You cannot change your destination overnight, but you can change your direction.   Jim Rohn

From Dr. Linda Henke, Santa Fe Center for Transformational School Leadership

I hope all of you have had an opportunity to relax and reflect a bit following the intense immersion experience of the Leadership Institute.  I wanted you to know how impressed I am with your passion and persistence.  You showed up for our learning in every way every day, and I was proud to be a part of the work you all did to propel your schools and your district forward.

Below I have posted a brief video clip from a longer address given by Linda Darling-Hammond (pictured above), a well-known educational writer, professor, and advocate for change in our schools.  In this section of the video Darling-Hammond argues against Theory X, which is a business theory based on the idea that people are motivated primarily by incentives, the good old carrots and sticks. She reinforces that the bureaucratic model that emerges when schools embrace Theory X results in the assembly line that I discussed in my keynote with you last week. In the bureaucratic model, expertise resides at the top of the organization; and we become obsessed with doing things “the right way.”  Compliance serves as the driving force in schools that adopt this model and leaders focus on motivating their followers. Power to change resides at the top of the hierarchy.

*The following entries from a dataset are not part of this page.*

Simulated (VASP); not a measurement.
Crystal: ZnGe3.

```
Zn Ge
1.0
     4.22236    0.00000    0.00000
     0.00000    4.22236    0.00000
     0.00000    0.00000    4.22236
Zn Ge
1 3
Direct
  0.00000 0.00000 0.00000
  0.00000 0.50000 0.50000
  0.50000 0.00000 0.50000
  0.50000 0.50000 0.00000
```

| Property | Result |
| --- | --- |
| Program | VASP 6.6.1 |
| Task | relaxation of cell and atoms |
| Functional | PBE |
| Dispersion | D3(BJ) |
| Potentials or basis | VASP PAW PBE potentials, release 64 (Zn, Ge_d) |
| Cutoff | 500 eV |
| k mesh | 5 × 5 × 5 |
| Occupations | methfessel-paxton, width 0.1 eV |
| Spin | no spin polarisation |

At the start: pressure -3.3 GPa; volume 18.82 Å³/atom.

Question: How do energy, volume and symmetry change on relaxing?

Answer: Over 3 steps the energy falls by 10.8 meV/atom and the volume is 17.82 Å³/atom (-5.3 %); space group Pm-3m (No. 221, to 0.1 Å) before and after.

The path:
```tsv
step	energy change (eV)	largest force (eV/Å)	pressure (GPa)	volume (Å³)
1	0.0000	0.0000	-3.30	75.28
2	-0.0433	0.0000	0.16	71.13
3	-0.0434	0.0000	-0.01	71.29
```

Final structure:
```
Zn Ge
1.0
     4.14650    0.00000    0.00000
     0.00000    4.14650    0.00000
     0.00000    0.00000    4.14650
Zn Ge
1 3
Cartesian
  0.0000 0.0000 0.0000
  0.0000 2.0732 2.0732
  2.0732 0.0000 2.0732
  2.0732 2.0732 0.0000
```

The professional approach that Darling-Hammond advocates for, based on what organizational literature calls Theory Y, begins with a much different premise—the idea that all humans want to learn and to develop skillfulness.  In schools embracing this theory, we find a commitment to expertise in the classroom—to developing teachers’ scholarship about learning, child development, and rich content knowledge.  Here the emphasis is on “doing the right thing,” on creating a thriving learning community embracing all adults and children in the school. Power for deep change under Theory Y resides closest to children, in the classrooms.

Adherence to one or the other of these theories creates very different schools for children.  Which best describes your theory of leadership?  Where does power to change exist in your school? Worth thinking about as you prepare for the coming school year.